Court of appeal judgment clarifies legality of undisclosed broker commissions

The ruling In Wood v Commercial First Business Ltd & Ors [2021] EWCA Civ 471provides ‘much-needed clarity’ to the lending industry on the liability of both the broker and the lender when a secret commission is paid.

A Court of Appeal judgment, handed down yesterday, has made it much more likely for a loan to be rescinded in cases where a broker was paid a commission by a lender, which was not disclosed to the borrower.  

The ruling confirms that, when considering a case where a fully secret commission was paid by a lender to a broker, it is not necessary for there to be a strict fiduciary duty owed by the broker to the borrower for the court to render the loan unenforceable.  

Instead, they must consider whether a ‘duty of loyalty’ is owed by the broker to the borrower. If such a duty exists, the payment of a secret commission exposes both lender and broker to applicable civil remedies, including rescission of the mortgage agreement and liability for damages to the borrower.

The appeals, brought by Business Mortgage Finance*, concerned two cases where borrowers defaulted on mortgage payments and subsequently sought to have the mortgages rescinded. In each case, the borrowers argued that commissions were paid by the lender to the mortgage broker, UK Mortgage and Financial Services Limited, without their knowledge or consent – a secret commission

The law surrounding the payment of secret commissions has been in a state of flux following two conflicting High Court judgments handed down in Commercial First Business Ltd v Pickup & Vernon [2017] CTLC and Wood v Commercial First Business Ltd (in liquidation) [2019] EWHC 2205.

In the Pickup and Vernon case, the High Court was persuaded that there was no fiduciary duty on the basis the borrowers could not have “reasonably expected undivided loyalty” as they did not have a contract with the broker or pay them a fee for their services and they were aware of the possibility of the payment of a commission. Conversely, the judge in the Wood case ruled it was not necessary for a fiduciary relationship to exist between the broker and borrower for there to be an obligation to disclose commissions received from the lender.

It was hoped that the recent appeals would provide some much-needed clarity for the lending industry over the conflicting High Court decisions. The appeals asked for the following three questions to be considered by the Court of Appeal:

  • Is a fiduciary relationship between the buyer and the broker a necessary pre-condition to the grant of relief against the payer of the undisclosed commission?
  • Did a fiduciary relationship exist between the buyer and the broker in these cases?
  • Are the commissions that were paid properly categorised as half-secret – when the broker makes clear that it may receive a commission but doesn’t disclose the exact amount?

Whilst both appeals were unsuccessful, the Court of Appeal decision offers some clarity as to what needs to be established when considering claims relating to the payment of secret commissions or bribes. The decision confirms that it is not necessary for there to be a fiduciary duty in the strict sense but a duty of ‘loyalty’. The presiding Lord Justice David Richards clarified that the simpler question to ask is:

“Did the “agent/payee” owe a duty to be impartial and to give disinterested advice, information or recommendations?”
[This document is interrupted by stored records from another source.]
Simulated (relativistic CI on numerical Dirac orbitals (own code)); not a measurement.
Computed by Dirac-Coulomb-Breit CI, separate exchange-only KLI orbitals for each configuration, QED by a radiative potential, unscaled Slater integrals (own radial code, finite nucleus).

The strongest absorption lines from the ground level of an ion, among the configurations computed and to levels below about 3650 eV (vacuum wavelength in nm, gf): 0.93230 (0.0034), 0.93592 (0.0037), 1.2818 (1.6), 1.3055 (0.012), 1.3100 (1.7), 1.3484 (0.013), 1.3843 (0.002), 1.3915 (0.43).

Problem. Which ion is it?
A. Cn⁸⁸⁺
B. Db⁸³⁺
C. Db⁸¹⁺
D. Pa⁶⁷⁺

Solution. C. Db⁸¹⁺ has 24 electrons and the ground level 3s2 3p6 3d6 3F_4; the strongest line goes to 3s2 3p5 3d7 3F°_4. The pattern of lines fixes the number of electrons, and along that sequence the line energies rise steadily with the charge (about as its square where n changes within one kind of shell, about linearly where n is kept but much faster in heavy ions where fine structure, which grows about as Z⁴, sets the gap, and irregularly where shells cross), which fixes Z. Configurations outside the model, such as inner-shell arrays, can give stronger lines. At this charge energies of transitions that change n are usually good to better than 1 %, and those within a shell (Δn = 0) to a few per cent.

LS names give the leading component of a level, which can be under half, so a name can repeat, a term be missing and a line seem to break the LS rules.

 If the answer is “yes”, then the common law and equitable remedies come into play:

  1. Payer and payee of the bribe or secret commission are liable to pay the bribe as money had and received;
  2. Payer and payee of the bribe or secret commission are liable as joint tortfeasors in deceit to pay damages for loss suffered by the innocent party;
  3. Payer liable for rescission as of right provided counter-restitution can be given.

The Court of Appeal also upheld that, the commissions paid by the lender to the broker were fully secret commissions on the basis that a general term in the Broker’s terms of business stating that commission may be received was not sufficient to negate secrecy. The Judgment also confirmed that if the bribe or secret commission is a “half-secret commission” case it is necessary for there to be a fiduciary duty, but that would only need to be a fiduciary duty of loyalty.

Susannah Marsh, Financial Services Litigation partner at law firm Moore Barlow, acted for the Appellants. She said: “This ruling will make it more difficult, albeit not impossible, in future cases to prove that a broker did not owe their customer a duty to provide information and advice impartially, which will in turn expose both the broker and the lender to the applicable civil remedies. Whilst payment of commission is commonplace in the lending industry, the appeal judgment undeniably highlights a vulnerability for lenders who paid commissions to brokers and did not tell the customer.”

“The positive we can draw is that the ruling provides some clarity and greater certainty in this complicated area of law. We now know that undisclosed commissions leave both lenders and brokers susceptible to claims by borrowers and in cases where the amount of commission is not disclosed by either the broker or the lender, there is a substantial risk that a Court will rescind the loan subject to the borrower being able to give counter restitution. In circumstances where the borrower cannot give counter restitution the loan cannot be rescinded. Therefore, the focus must now shift to settling these issues and agreeing the figures, rather than getting bogged down in costly and time-consuming arguments about defining the broker/borrower relationship.”

Stuart Cutting of Three Stone, Junior Counsel for the Appellants, echoed Susannah’s comments and added: “This is a significant judgment and clarification of the law for the lending industry and something that has been eagerly awaited. This will now allow lawyers to better advise their clients following the clarification by Lord Justice David Richards. Whilst a complex review of the relationship between the broker and the borrower was actively discouraged by the Court, there will be specific cases arise where the terms of engagement of the broker require a proper consideration as to the duties owed by the broker to the borrower. However, as Susannah says in most cases the focus must shift to settling the issues of remedy and agreeing figures for counter-restitution.”